Second day of pitched battles inside prison fortress
Northern alliance troops and captured Osama bin Laden loyalists have fought a second day of pitched battles in a prison fortress.
The rebel prisoners have been firing rocket-propelled grenades at their former captors in Mazar-e-Sharif.
Troops struggled to subdue a band of prisoners who took refuge in one of the towers of the fort.
Hundreds of the prisoners have already been killed in an insurrection that began when captives pulled weapons from their tunics and attacked their guards.
The Pentagon said five US military men were injured in friendly fire but that no US military personnel had been killed.
The violence spilled into a second day despite declarations by the alliance and the Pentagon that the uprising had been quelled.

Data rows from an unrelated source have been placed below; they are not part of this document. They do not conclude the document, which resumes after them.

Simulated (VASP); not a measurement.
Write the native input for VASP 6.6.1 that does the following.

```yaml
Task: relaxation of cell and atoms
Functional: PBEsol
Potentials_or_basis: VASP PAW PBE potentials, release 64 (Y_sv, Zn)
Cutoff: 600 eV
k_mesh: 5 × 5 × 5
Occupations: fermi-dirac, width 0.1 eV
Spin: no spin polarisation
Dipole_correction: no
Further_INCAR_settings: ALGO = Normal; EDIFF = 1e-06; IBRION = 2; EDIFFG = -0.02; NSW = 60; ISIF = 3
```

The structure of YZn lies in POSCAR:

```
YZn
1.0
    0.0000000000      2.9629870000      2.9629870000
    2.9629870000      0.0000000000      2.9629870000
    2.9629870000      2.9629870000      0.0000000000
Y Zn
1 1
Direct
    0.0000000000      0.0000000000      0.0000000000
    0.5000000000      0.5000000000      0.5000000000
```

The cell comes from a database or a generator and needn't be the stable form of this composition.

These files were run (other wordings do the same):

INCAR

Alam, an alliance commander outside the fort co-ordinating attacks, said: "They're fighting until death. For this reason, it has continued. They won't hand themselves over alive."
Alam said 2,000 alliance troops were inside the 18th-century fortress, 10 miles west of Mazar-e-Sharif, and more were on the way.
US Defence Secretary Donald Rumsfeld says he doesn't think Taliban leader Mohammed Omar will surrender. He says he doesn't see Omar as "the surrendering type".
The Northern Alliance says he's hiding with Osama bin Laden in southern Afghanistan.